3. Dynamic System Simulation and Neural Operator Surrogates

Fast, accurate simulation of power generation system trajectories under transient or time-varying conditions is a central requirement for stability analysis and real-time control. Traditional approaches solve coupled ODE/DAE models using numerical integration, but recent advances employ data-driven neural operator surrogates that approximate entire solution operators.

Physics-Informed Deep Operator Networks (PI-DeepONet) learn the mapping $x(t) = \mathcal{G}(x_0, u)(t)$ from initial conditions $x_0$ and time-dependent inputs $u(t)$ to the full system state trajectory (Karampinis et al., 7 Nov 2025). This framework encodes the ODE residuals into the learning loss, enforcing physical consistency and improving generalization. Branch and trunk neural networks represent input trajectories and query coordinates, respectively, yielding batched operator inference. Empirical benchmark results show sub-0.5% trajectory errors and > $30\times$ speedup over RK45, with physics-informed regularization enhancing both stability and scalability relative to PINN surrogates. Such neural operators are directly integrable into digital twin and real-time control loops.

4. Economic, Techno-Economic, and Capacity–Dispatch Optimization Frameworks

The economic optimization of generation assets—including siting, sizing, dispatch, and investment decisions—brings together engineering models, regulatory inputs, and market mechanisms within integrated optimization frameworks.
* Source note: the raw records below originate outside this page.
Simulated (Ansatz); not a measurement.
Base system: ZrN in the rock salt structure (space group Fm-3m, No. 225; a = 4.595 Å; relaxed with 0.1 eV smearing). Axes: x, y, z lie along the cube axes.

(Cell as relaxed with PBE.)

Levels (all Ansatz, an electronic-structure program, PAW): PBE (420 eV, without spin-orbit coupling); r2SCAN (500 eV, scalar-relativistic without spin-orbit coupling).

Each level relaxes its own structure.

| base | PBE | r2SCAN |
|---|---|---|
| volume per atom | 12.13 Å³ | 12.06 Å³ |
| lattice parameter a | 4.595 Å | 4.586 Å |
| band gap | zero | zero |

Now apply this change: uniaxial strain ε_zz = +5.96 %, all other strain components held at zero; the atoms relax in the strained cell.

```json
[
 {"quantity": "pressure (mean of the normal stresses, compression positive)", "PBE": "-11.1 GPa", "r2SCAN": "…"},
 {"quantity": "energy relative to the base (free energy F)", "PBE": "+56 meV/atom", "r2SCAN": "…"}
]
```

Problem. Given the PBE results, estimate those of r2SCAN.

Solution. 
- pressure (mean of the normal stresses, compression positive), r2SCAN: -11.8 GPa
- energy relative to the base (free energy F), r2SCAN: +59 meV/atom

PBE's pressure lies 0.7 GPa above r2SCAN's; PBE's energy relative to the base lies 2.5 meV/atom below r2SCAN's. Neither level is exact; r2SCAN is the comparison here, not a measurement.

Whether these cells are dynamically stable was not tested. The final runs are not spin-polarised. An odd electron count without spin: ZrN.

REopt Lite is a mixed-integer-linear programming engine that jointly selects, sizes, and dispatches a portfolio of behind-the-meter DERs (PV, wind, storage, generators, CHP, etc.) to minimize life-cycle cost, subject to load, tariff, technical, and resilience constraints (Mishra et al., 2020). The model balances hour-by-hour power flow and storage dynamics over annual or multi-year time horizons; economic parameters (capital, O&M, tax credits, net-metering, and utility rates) are embedded directly; open-source implementation supports batch scenario runs and robust sensitivity analysis.

The ECOGEN-CCD framework formulates convex co-design of generator and multi-domain storage size/dispatch strategies (including thermal, battery, and hydrogen) for maximizing system net present value under operational and market constraints. The system is represented as coupled affine dynamic equations, discretized and solved as large-scale LP/QP using direct transcription in DTQP. Real case studies demonstrate integration of NGCC with thermal storage and CCS, wind with BESS, and nuclear with hydrogen, validating computational efficiency and extensibility (Azad et al., 22 Apr 2024).

For multi-regional capacity modeling under environmental stressors, analytical frameworks propagate plant-level derating laws (e.g., hydrological, thermal, meteorological constraints) through the regional generator fleet, computing aggregate capacity factors under baseline and perturbed climate scenarios. This modular approach enables quantitative resilience analysis for both conventional and renewable fleets (Shuai et al., 2023).

5. Scenario Generation and Uncertainty Quantification

Rigorous scenario and uncertainty modeling for power generation integrates multivariate probabilistic forecasts, scenario ensembles, and quantification of joint spatiotemporal uncertainty for robust operations and planning.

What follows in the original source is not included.